Multi-headed Neural Ensemble Search
This work addresses the problem of high computational resources in ensemble search for machine learning practitioners, offering a more efficient incremental improvement.
The paper tackled the computational cost of Neural Ensemble Search (NES) by introducing multi-headed ensembles with a shared backbone and multiple prediction heads, enabling end-to-end training and one-shot NAS optimization, which resulted in finding robust ensembles 3 times faster while maintaining comparable performance to other methods.

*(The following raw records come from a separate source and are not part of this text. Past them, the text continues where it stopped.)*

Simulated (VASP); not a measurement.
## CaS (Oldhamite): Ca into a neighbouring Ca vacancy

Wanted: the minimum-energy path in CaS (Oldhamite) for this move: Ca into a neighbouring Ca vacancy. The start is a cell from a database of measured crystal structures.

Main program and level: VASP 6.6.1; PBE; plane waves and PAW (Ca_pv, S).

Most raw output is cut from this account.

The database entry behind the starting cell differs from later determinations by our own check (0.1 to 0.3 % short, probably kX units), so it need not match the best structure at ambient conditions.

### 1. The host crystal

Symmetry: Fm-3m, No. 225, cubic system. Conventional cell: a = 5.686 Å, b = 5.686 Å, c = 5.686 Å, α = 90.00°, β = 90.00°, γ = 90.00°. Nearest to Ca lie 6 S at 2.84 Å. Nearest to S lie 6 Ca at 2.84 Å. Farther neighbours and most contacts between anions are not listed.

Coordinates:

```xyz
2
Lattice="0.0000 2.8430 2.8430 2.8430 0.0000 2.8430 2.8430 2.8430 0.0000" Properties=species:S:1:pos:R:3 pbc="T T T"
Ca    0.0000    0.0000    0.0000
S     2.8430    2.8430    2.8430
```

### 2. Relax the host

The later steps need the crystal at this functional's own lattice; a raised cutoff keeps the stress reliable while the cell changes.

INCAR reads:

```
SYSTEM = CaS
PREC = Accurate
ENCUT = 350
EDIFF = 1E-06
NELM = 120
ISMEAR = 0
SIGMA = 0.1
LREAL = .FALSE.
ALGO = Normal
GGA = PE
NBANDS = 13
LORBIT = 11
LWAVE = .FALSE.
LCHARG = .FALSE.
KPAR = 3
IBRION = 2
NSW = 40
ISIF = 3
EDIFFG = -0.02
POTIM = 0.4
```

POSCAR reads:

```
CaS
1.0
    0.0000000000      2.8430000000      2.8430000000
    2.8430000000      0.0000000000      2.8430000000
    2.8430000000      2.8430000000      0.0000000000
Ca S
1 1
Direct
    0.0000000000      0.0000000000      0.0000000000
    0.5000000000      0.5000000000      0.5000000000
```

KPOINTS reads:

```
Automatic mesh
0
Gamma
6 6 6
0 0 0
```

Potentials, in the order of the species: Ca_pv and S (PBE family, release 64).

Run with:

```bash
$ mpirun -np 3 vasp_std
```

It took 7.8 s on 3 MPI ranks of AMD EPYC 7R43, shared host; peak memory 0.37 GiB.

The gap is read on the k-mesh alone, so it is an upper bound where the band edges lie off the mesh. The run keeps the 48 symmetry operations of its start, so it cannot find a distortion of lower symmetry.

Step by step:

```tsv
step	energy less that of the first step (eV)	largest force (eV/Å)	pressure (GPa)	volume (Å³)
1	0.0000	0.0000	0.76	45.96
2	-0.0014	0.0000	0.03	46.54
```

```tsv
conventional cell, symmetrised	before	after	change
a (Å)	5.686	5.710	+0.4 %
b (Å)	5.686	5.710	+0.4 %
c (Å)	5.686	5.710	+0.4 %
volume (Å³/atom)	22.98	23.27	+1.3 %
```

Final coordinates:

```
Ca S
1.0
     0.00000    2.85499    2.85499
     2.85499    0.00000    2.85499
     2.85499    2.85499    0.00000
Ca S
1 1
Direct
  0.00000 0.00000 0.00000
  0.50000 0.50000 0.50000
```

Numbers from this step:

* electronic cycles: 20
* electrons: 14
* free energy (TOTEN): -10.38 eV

Ensembles of CNN models trained with different seeds (also known as Deep Ensembles) are known to achieve superior performance over a single copy of the CNN. Neural Ensemble Search (NES) can further boost performance by adding architectural diversity. However, the scope of NES remains prohibitive under limited computational resources. In this work, we extend NES to multi-headed ensembles, which consist of a shared backbone attached to multiple prediction heads. Unlike Deep Ensembles, these multi-headed ensembles can be trained end to end, which enables us to leverage one-shot NAS methods to optimize an ensemble objective. With extensive empirical evaluations, we demonstrate that multi-headed ensemble search finds robust ensembles 3 times faster, while having comparable performance to other ensemble search methods, in both predictive performance and uncertainty calibration.